Capital’s share of income has gone up somewhat steadily since around ‘75, though there has been a recent decline since the crash (capital defined as rent, profits, interest, dividends, capital gains, etc).
Piketty doesn’t do much justice to the poitical dimensions—his book is focused almost entirely on the structural economic features that result in greater inequality over time. Which is probably intentional (he is not trying to explain all the things that might affect inequality, but rather be meticulous about one particular component of it). Still, it means his take on inequality is very incomplete.
Other criticisms:
- a lot of historical data is just estimates (probably not very precise)
- he has a very narrow definition of capital as wealth (excludes human)

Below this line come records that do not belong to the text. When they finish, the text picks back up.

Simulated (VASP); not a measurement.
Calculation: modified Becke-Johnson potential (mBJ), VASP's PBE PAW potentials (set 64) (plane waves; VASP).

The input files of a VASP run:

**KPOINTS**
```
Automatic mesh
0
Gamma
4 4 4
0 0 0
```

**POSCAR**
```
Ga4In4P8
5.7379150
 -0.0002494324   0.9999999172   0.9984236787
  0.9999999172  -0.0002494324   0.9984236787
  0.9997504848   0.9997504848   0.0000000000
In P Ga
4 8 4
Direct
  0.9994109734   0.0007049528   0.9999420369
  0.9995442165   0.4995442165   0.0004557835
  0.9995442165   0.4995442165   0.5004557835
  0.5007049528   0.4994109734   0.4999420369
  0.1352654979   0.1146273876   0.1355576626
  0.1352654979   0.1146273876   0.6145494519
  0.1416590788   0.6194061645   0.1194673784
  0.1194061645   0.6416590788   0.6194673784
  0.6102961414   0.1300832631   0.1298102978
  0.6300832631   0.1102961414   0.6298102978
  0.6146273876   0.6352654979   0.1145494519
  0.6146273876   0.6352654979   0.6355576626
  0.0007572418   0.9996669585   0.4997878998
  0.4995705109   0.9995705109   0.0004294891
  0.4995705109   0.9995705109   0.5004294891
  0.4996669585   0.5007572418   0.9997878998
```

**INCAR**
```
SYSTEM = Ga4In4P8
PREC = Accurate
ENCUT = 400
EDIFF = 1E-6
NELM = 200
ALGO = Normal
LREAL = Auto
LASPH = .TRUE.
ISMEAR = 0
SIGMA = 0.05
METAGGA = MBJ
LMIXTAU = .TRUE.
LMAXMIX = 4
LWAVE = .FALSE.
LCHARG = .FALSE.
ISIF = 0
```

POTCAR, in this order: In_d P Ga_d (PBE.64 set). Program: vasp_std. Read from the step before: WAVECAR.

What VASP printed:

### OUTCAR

- the rate of return is never actually uniformly constant, but he assumes it is for the purpose of making his calculations easier
- the politics of redistribution, property rights, and financialisation are all incredibly relevant to the narrative but are mostly ignored
Our approach: the political and social institutions
This includes: political party scene, constitution, pre- and redistribution, welfare institutions, macroeconomic policy. We’ll be looking at two core (compatible) factors that explain changes in inequality:
- democracy leads to greater redistribution
- political ideational change, from Keynes to Friedman/Hayek (Mont Pelerin)
The latter helps explain growth/reduction of government size as well as the difference between the distribution of votes and the distribution of (post-tax) income.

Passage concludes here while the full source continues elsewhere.